So... those of youi already using FBReader, where do you recommend? What format? What do we need to avoid? Can we buy books or are we limited to what's available free?
Well, if you are a fan of Science Fiction, there is also the Baen Free Library. It has a collection of free books from current authors, like David Drake, David Weber, Eric Flint and John Ringo. I have also bought books from Baen's site.

For example I can find a number of places selling books on this list - are they all encryption free? Or do I have to avoid the ones marked 'secure' (which cuts down their listing considerably!)

And within that - what is good to read there? (Yes, I know that's utterly subjective... I'm curious what people are reading on maemo devices!)

I'm excited that the reader has made it to 'extras' having promised myself no more 'testing' apps till I've given feedback.
I have had pretty good luck with mobi and epub formats.
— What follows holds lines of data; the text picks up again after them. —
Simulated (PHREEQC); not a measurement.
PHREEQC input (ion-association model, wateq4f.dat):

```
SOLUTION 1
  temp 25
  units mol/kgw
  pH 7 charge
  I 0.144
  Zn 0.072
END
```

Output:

Another application which I run on my desktop is an ebook library manager called Calibre. From the user manual:

calibre is an e-book library manager. It can view, convert and catalog e-books in most of the major e-book formats. It can also talk to a few e-book reader devices. It can go out to the internet and fetch metadata for your books. It can download newspapers and convert them into e-books for convenient reading. It is cross platform, running on Linux, Windows and OS X.
It is nice because you can convert various formats, including pdf and html to epub or mobi, and upload to your device (I use scp to copy books over). A cross section of my books include leisure reading like the Baen books, conversions of PDFs and html on various subjects including Linux administration, high performance computing, and security, and a couple of public domain books.